NOTE ON THE USE OF THIS COMMENTARY
Whenever a specific window is used it will be printed in italics and underlined.
When we ponder the Scriptures prayerfully we no longer feel alone. We have the unshakeable certainty that someone is speaking to us, someone in seeking us and someone is standing by our side, and we are given new strength and encouragement through the presence of the Risen Lord.
As you wrestle with today’s reading you will soon realise the need to concentrate on just one part of the text. There is just too much here to handle during one time of reading, reflection and responding (prayer). Take only part each day for your prayer.
PRAYER before praying Scripture.
FATHER, you gave St Jerome and St Paula delight in his study of Holy Scripture. May we find in your word the flood of salvation and the fountain of life that you have promised, through Christ Our Lord.
Let us now read this Sunday’s Good News
TWENTY-SEVENTH SUNDAY OF ORDINARY TIME.
YEAR 1; Matthew 21: 33 – 43
33 “Here is another parable.”
The word “parable” means “comparison.” Parables were told to reveal, not to hide the truth. We can see a perfect example of the form and function of a parable in 2 Sam 12: 1 – 4. Take a moment to read it.
At first glance the parable appears to be simply a short fictional story. A parable is told to personally criticise the person to whom the parable is told, to raise that person’s consciouness to a new level of understanding, to call that person to conversion and reform.1
In order to understand the parable we must be aware of the context in which it is told. This parable is told by Nathan, the prophet, to David who had committed adultery with Bathsheba and arranged for the murder of her husband. David gets involved in the story and condemns the perpetrator. At this point Nathan informs him that he is the guilty party.
A parable is a comparison in that it compares someone in the story to someone listening to the story.
As we study and reflect on today’s gospel please keep this understanding of parable in mind.

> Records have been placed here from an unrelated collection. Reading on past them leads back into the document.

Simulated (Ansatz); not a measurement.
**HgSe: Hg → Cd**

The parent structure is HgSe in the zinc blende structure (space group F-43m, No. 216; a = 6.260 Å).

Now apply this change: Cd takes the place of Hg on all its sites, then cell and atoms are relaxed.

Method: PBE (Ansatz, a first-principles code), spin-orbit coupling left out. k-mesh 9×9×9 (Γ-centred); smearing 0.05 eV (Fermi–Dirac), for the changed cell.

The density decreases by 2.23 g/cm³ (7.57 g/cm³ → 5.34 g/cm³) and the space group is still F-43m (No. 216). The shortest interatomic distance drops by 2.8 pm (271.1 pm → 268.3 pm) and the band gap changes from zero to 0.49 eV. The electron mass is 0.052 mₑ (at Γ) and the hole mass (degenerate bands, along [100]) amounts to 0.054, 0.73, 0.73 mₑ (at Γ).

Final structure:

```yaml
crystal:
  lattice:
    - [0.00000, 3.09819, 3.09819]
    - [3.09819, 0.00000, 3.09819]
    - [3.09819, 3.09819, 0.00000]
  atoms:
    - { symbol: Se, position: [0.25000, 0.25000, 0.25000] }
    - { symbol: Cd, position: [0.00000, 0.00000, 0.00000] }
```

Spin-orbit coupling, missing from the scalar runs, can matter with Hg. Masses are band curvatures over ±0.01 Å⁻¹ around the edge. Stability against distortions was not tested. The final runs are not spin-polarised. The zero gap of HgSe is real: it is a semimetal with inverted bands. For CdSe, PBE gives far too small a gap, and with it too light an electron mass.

The audience: The chief priests and the Pharisees. 21: 23; 21: 45
There was a landowner who planted a vineyard, put a hedge around it, dug a wine press in it, and built a tower. Then he leased it to tenants and went on a journey. 34When vintage time drew near, he sent his servants to the tenants to obtain his produce. 35But the tenants seized the servants and one they beat, another they killed, and a third they stoned. 36Again he sent other servants, more numerous than the first ones, but they treated them in the same way. 37Finally, he sent his son to them, thinking, ‘They will respect my son.’ 38But when the tenants saw the son, they said to one another, ‘This is the heir. Come, let us kill him and acquire his inheritance.’ 39They seized him, threw him out of the vineyard, and killed him.
The response to the parable.
Jesus puts this question to the scribes and the Pharisees,
“40What will the owner of the vineyard do to those tenants when he comes?” 41They answered him, “He will put those wretched men to a wretched death and lease his vineyard to other tenants who will give him the produce at the proper times.”
This follows the pattern of the story from 2 Sam 12: 1 – 4. The persons accused in the parable become the Judge and condemn their own behaviour. That they realised that they were the guilty parties is indicated in, “45When the chief priests and Pharisees heard his parable they knew he was speaking about them.”
The leaders are being criticised for not carrying out God’s will in caring for the community; their unfaithfulness to the covenant; using their gifts for their one advantage rather than in service of their Lord.2
They have hijacked God himself. At the beginning of the parable Jesus describes his / a caring and unconditionally loving God. “There was a landowner who planted a vineyard, put a hedge around it, dug a wine press in it, and built a tower. Then he leased it to tenants.”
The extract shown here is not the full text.